Advancing 3D Gaussian Splatting Editing with Complementary and Consensus Information
This work addresses visual fidelity and consistency issues in 3D scene editing for applications like computer graphics and virtual reality, representing an incremental improvement over existing approaches.
The paper tackles inconsistent geometric reconstructions and over-texture artifacts in text-guided 3D Gaussian Splatting editing by introducing a complementary information mutual learning network and a wavelet consensus attention mechanism, resulting in superior rendering quality and view consistency compared to state-of-the-art methods.

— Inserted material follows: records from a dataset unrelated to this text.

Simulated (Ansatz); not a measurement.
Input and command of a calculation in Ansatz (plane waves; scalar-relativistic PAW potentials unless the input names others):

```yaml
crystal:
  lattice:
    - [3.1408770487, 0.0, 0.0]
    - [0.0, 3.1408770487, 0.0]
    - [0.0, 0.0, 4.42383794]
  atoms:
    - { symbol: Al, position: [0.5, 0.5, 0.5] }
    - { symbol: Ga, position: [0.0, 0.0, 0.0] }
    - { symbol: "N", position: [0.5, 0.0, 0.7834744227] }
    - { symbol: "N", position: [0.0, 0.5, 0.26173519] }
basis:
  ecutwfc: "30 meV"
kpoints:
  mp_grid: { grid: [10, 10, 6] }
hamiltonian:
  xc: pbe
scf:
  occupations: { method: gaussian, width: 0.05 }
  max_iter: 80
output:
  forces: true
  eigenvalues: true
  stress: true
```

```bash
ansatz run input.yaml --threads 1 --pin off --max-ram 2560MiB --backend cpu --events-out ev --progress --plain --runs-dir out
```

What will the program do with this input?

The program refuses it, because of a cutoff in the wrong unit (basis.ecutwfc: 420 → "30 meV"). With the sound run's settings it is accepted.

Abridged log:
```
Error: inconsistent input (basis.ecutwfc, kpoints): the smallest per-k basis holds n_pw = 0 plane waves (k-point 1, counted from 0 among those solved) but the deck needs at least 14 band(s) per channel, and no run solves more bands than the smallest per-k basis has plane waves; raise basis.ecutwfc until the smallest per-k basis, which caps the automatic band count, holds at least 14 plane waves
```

We present a novel framework for enhancing the visual fidelity and consistency of text-guided 3D Gaussian Splatting (3DGS) editing. Existing editing approaches face two critical challenges: inconsistent geometric reconstructions across multiple viewpoints, particularly in challenging camera positions, and ineffective utilization of depth information during image manipulation, resulting in over-texture artifacts and degraded object boundaries. To address these limitations, we introduce: 1) A complementary information mutual learning network that enhances depth map estimation from 3DGS, enabling precise depth-conditioned 3D editing while preserving geometric structures. 2) A wavelet consensus attention mechanism that effectively aligns latent codes during the diffusion denoising process, ensuring multi-view consistency in the edited results. Through extensive experimentation, our method demonstrates superior performance in rendering quality and view consistency compared to state-of-the-art approaches. The results validate our framework as an effective solution for text-guided editing of 3D scenes.